Anniversaries can be sobering events when coming to terms with one's own aging. It has been 30 years since Ridley Scott's Alien first appeared in theaters, but it seems like only yesterday that I was seeing set designs published in Omni and eagerly awaiting the chance to see the movie. The special effects artwork for the crashed ship, the "facehugger" and the alien itself were remarkable for their time.
Today, two things I (you) didn't know about the "chestbuster." First, the design was based on a triptych by the artist Francis Bacon ("Three Studies for Figures at the Base of a Crucifixion). When the work was displayed in 1945...

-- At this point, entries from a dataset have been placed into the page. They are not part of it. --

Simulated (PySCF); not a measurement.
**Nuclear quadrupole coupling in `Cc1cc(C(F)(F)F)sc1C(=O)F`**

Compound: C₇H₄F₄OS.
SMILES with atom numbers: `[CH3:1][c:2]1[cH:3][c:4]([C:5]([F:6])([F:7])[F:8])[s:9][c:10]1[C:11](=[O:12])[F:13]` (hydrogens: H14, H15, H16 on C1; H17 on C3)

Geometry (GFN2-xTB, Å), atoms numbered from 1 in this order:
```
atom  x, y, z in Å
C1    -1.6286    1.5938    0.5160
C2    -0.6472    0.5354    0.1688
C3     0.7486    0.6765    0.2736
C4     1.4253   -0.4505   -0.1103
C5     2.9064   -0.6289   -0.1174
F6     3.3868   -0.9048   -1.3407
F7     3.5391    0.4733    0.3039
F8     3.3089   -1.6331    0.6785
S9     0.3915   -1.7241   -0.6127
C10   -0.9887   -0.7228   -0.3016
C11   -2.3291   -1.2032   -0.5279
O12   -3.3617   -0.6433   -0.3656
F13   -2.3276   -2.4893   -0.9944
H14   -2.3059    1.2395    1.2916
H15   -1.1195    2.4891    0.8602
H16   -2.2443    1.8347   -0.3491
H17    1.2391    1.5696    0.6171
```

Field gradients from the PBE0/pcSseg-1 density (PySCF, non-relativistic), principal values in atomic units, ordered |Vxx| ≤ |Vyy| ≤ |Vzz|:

Patrons and critics alike were unnerved by the sight of the work. Russell describes being shocked by "images so unrelievedly awful that the mind shut with a snap at the sight of them. Their anatomy was half-human, half-animal, and they were confined in a low-ceilinged, windowless and oddly proportioned space. They could bite, probe, and suck, and they had very long eel-like necks, but their functioning in other respects was mysterious. Ears and mouths they had, but two at least of them were sightless."Secondly, an article in The Guardian this week explains how Ridley Scott was able to get such dramatic responses from his actors when the chestbuster appeared:
Scott famously shot the film in one take with four cameras, and purposely kept the actors in the dark as to what, exactly, they were about to witness. It is safe to assume that none of them were as startled as Veronica Cartwright (playing the Nostromo's navigator), who is shown recoiling in genuine horror from a spray of blood. "What you saw on camera was the real response," recalls co-star Tom Skerritt. "She had no idea what the hell happened. All of a sudden this thing just came up."Clever.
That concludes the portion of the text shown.